Red Rags

The house I grew up in was always stocked with red rags. We had them in the cabinet under the kitchen sink, the corner of the laundry room, the bathroom floor next to the plunger (just in case). But we didn’t only keep them there. The ever-absorbent automotive staples were also stacked knee high in tenuous towers on the floor of my dad’s painting shed. A sack stuffed full of them rode around with us behind the bench seat of his Ford Ranger, a few bumped along in the trough of his golf cart, and one was often hanging halfway out of the back pocket of his jeans. Before the days of disposable everything, these industrial towels were our clean-up go-tos. We never knew when we would need one, but a red rag was within reach in case we did.

Drying the Rags by Daniel Kulinski (CC BY-NC-SA 2.0)

And like the Energizer Bunny, they lived on and on and on.

I never knew where or how we got these save-the-days, but they seemed to procreate. As a result, I rarely had to look for one. They were typically just there.  Ready, willing and able, they could take care of most any mess we might make. And they were almost impossible to destroy. Resistant to rips and tears, red rags were designed for heavy usage. High-intensity burly jobs that required scrubbing and wringing were their forte.  The tougher the task, the better they performed. And like fine wine, they tended to improve with time.

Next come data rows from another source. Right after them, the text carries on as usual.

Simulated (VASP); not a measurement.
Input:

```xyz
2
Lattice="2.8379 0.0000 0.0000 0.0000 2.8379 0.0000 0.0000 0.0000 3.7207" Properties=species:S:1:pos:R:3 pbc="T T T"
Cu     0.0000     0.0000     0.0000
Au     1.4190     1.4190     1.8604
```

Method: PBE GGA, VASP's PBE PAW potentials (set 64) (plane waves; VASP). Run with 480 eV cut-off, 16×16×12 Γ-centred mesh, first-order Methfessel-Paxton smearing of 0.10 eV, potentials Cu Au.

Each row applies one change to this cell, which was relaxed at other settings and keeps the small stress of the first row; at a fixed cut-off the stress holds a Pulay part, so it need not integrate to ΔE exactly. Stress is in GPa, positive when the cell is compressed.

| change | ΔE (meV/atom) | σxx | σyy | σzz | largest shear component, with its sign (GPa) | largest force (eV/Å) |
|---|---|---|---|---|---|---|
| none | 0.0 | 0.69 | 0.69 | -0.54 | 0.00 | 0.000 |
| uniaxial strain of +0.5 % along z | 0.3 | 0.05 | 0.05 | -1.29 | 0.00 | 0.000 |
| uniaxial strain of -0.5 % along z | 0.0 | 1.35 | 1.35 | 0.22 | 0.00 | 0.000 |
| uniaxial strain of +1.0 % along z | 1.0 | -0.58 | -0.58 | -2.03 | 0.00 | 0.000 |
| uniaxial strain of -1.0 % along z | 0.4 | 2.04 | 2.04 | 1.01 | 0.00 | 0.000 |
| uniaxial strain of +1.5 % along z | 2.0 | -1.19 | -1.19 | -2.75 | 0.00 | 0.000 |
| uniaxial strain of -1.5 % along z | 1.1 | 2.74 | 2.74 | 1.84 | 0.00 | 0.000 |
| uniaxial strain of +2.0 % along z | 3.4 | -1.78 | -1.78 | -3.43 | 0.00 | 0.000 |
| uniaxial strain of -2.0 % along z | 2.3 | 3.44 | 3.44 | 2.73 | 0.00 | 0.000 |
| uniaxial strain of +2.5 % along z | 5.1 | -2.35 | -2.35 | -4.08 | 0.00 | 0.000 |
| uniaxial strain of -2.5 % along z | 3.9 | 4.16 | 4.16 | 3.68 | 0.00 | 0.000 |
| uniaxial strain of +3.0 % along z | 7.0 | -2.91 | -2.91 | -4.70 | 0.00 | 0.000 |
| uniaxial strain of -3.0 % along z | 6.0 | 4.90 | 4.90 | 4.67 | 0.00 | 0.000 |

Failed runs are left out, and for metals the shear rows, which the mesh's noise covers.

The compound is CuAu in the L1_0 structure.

Red rags also rarely encountered a substance they couldn’t absorb. Water, paint, grease, oil--they could soak up most anything, though I always wondered where they put it.  The thirsty cloths were deceiving because they were so thin, and even when removing liquid, they never expanded like a sponge. They just cleaned up sludge and scum and took it with them, functioning as erasers, leaving little residue behind.

Last week, I stumbled upon a bucket of these bad boys in the corner of our shed while looking for an extra space heater to ward off freezing pipes.  Tucked underneath the zip sled the kids used to ride at the lake, they sat jumbled (not neatly stacked like dad’s) proudly brandishing their scars and stains. 

Their unassuming necessity struck me. 

Like a Marvel comic hero, they just hang out until they’re needed, then they’re there. The mighty mouse who shows up to save the day!

I have friends like that. 

And I’ve had more than a point guard or two. 

People who just clean up whatever spills. Quickly, expertly, thoroughly. They swoop in, make the mess disappear, and then leave everything affected good as new.  

I don’t know what I’d do without them.